Bob Denver starred as the bumbling crewman Gilligan, whose efforts to escape were usually thwarted by his own ineptness, and Alan Hale Jr played the long-suffering skipper, Jonas Grumby. The castaways used natural resources such as bamboo to make huts, tables and chairs but seemed unable to construct a raft that would carry them to freedom. Critics also scoffed at visitors arriving on the island and leaving without providing help.
But the world that Schwartz created won over viewers, who were lured into it each week with a theme song that he co-wrote himself with George Wyle, The Ballad of Gilligan's Isle, introducing the characters and their predicament. By the time the programme was axed in 1967 there had been no escape or rescue.

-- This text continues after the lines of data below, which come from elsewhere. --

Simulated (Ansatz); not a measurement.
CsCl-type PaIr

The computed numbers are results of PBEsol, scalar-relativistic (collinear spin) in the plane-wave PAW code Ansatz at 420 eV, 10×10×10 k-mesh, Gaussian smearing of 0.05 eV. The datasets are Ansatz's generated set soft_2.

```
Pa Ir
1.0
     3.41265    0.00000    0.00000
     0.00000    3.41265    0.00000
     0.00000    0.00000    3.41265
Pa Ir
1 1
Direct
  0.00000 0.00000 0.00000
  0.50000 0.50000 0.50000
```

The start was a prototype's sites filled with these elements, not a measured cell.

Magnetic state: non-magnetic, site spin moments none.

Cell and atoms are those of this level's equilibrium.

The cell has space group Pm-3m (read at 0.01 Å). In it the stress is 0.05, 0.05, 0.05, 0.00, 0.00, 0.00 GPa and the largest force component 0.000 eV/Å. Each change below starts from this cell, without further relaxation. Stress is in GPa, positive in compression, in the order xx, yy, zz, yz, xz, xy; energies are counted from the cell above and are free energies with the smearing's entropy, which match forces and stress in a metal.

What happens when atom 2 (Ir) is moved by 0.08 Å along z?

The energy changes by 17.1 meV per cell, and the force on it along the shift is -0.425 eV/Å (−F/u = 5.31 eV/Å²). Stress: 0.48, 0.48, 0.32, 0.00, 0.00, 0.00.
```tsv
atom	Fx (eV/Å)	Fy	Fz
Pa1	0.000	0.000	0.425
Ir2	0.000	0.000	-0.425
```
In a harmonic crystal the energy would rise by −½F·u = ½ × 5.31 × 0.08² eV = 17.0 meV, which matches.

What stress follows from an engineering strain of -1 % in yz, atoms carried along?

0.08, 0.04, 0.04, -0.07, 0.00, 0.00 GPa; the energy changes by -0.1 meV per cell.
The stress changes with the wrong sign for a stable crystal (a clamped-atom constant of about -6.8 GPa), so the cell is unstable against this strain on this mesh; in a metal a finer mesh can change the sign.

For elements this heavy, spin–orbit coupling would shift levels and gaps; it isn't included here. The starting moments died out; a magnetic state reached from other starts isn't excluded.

It retained enough interest to spawn two animated series, The New Adventures of Gilligan (1974-77) and Gilligan's Planet (1982-83), as well as three television films, Rescue from Gilligan's Island (1979), The Castaways on Gilligan's Island (1979) and The Harlem Globetrotters on Gilligan's Island (1981). Schwartz also devised a stage show, Gilligan's Island: The Musical, which has toured the US since 1992.
He had similar, long-running success with The Brady Bunch (1969-74), about two families becoming one after the marriage of Mike Brady (Robert Reed), a widowed architect with three sons, and Carol Martin (Florence Henderson), who had three daughters. Again, Schwartz wrote the theme song, which explained this "blending" – at a time when divorce and re-marriage were topical themes. (He conceived The Brady Bunch after reading a report that 40 per cent of marriages in the US involved children from previous marriages.) Although the sitcom never had sky-high viewing figures, it remained popular – particularly with children returning home from school – when it was repeated on cable channels.
Spin-offs have included the cartoon series The Brady Kids (1972-74),the television film The Brady Girls Get Married (1981), followed by one season of The Brady Brides (1981), another feature-length production, A Very Brady Christmas (1988), and the less successful series The Bradys (1990). Again, there was a stage production, The Real Live Brady Bunch, from 1991.
With the original remaining part of the American psyche, it was parodied in the 1995 film The Brady Bunch Movie, with the characters played by new actors, as well as A Very Brady Sequel (1996) and the television film The Brady Bunch in the White House (2002). All were produced by Schwartz but scripted by others.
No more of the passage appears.